That's to say, is the sign of the potential significant, rather than just the absolute value?

 

[dx]

Yes, that's correct. The sign certainly is important.

 

[Rasalhague]

Thanks!

 

[dx]

If you're ever unsure of the sign, here's a good way to check: the potential must decrease in the direction of force. For example, for two masses m and M, the gravitational potential must decrease as you bring them closer together (i.e. as you decrease r).

 

[Rasalhague]

I think this might shed some light on what was confusing me about this gravity simulation applet. I was puzzled by the fact that a smaller radius corresponded to a higher value, but on rereading the instructions, I see that the values plotted are actually "effective potential" (another new idea to me), rather than gravitational potential. Although sometimes the instructions simply call it potential...

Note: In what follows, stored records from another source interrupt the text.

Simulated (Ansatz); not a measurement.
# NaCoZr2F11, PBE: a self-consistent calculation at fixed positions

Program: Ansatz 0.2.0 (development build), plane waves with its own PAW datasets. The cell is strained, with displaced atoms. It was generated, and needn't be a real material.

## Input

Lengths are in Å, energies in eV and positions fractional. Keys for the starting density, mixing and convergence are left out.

http://astro.u-strasbg.fr/~koppen/body/Lagrange.html
http://astro.u-strasbg.fr/~koppen/body/LagrangeHelp.html

But what exactly is "effective potential" and how does it relate to "potential" and "potential energy". From Wikipedia, I get the impression that it's is a property of an object with a particular mass and angular velocity, whereas the applet seems to treat it more like potential, not dependent on the properties of the object being affected. Or perhaps I've misunderstood. Wikipedia has the following equation, among others:

$$\frac{1}{2}mv^{2} = E - V_{E}\left(r \right)$$

http://en.wikipedia.org/wiki/Effective_potential

where $$V_{E}\left(r \right)$$ is effective potential, and $$E$$ is the total energy, the Hamiltonian. But wouldn't that make effective potential equivalent to potential energy, or is this equation only applicable to a special case?

 

[Bob_for_short]

I've just encountered the terms Hamiltonian and Lagrangian. I've read that the Hamiltonian is the total energy $$H = T + U$$, while the Lagrangian $$L = T - U$$, where $$T$$ is kinetic energy, and $$U$$ potential energy.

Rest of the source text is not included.